Friday, March 1, 2013

This is how pretext works under Title VII

Pretext remains the backbone of nearly every Title VII case. The plaintiff has to show that the employer's reason for mistreating her was false, permitting the inference of discrimination or retaliation. For the judge, this is not a legal question, but a factual one. Each judge brings her own views into this puzzle.

The case is Summa v. Hofstra University, decided on February 21. There are many ways to attack the employer's justifications as pretextual. Very often these efforts don't work. The plaintiff is either nitpicking or the employer genuinely had good reason to terminate or demote the plaintiff. In this case, the Court of Appeals (Raggi, Pooler and Lynch) takes the pretext analysis as far as I've seen it lately, concluding that a jury may find that a Hofstra University graduate student who also worked for the University was denied certain positions in retaliation for complaining about sexual harassment. There were three positions at issue.

1. After complaining about harassment, Summa was denied the position of team manager of the school's football team, a position she had previously held. The college argued that it was unaware that Summa wanted the position for the spring 2007 football season. However, "Summa presented evidence that she had repeatedly discussed the spring season with the football coaching staff and, more tellingly, presented an e-mail that listed her stipend for the year as 'Fall: $700 Spring: $300.'” And, the fact that Summa waited until just before the spring season to request the team schedule "corroborates her account that she had been told she had the position already lined up, thus obviating any need to contact the department at an earlier time." This is what we call drawing all inferences favorable to the plaintiff on a motion for summary judgment.

2. Summa was also denied a graduate assistantship position. The human resources director (who knew about plaintiff's sexual harassment complaint) encouraged the hiring official, Connolly, to re-interview plaintiff for the position after she had already been offered the job. HR also encouraged Connolly to then deny plaintiff the position. And, when plaintiff was told to meet with Connelly, she was not informed that the job offer was in danger of being revoked if the interview did not go well; plaintiff was simply told to "meet" with Connolly. Plaintiff was the only potential graduate assistant who had an interview with Connolly and she was the only one whose references were contacted. Contrary to its usual practice, HR also involved itself in this hiring process more substantially than usual. This kind of disparate treatment is evidence of pretext.
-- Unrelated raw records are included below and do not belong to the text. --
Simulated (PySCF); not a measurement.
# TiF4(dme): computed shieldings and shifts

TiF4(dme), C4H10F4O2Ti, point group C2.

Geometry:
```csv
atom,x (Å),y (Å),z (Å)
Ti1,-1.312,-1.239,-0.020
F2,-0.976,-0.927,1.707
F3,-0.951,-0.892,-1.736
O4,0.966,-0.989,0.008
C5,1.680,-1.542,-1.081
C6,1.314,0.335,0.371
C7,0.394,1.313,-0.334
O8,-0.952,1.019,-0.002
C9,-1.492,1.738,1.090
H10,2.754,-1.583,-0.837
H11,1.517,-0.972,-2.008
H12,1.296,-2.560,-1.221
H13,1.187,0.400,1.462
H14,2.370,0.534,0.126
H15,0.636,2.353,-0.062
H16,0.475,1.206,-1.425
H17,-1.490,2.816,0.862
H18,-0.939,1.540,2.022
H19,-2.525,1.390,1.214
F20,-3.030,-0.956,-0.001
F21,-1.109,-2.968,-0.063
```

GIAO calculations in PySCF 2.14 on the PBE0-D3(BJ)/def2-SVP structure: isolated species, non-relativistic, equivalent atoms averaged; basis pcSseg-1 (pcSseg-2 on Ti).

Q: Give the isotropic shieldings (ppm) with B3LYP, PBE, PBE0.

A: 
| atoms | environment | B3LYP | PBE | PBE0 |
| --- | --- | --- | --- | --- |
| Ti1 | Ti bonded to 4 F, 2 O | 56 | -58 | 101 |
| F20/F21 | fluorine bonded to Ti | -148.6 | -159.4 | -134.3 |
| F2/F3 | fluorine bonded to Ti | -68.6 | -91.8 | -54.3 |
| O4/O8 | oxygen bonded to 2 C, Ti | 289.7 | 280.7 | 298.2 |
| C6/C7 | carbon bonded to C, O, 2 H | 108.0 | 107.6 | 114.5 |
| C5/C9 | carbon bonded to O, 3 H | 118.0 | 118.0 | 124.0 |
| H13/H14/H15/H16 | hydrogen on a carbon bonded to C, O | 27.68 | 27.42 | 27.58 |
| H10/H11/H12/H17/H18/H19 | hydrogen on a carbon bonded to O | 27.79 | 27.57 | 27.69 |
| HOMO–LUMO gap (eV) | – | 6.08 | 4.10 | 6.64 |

3. In addition, Summa was denied student employment privileges because she had double-booked some hours, contrary to the rules. But HR admitted that she had never looked into the billing practices of any other student, and student employment privileges had never been previously terminated for this practice. When double-billing had happened in the past, it was not the student but the supervisor who was terminated. So why was Summa terminated in this instance? The jury may infer retaliatory pretext.

Pretext is a funny thing. In straight disparate treatment cases, the Second Circuit remains a pretext-plus court, which means that pretext alone usually will not get you a trial, though there are some exceptions. There has to pretext plus, i.e., sexist comments or a racially-biased reduction in force. Pretext plus does not usually apply in retaliation cases like Summa v. Hofstra University, though. If the plaintiff makes out a prima facie case of retaliation, and she is able to cast doubt on the employer's justification for the adverse action, the case will probably go to trial.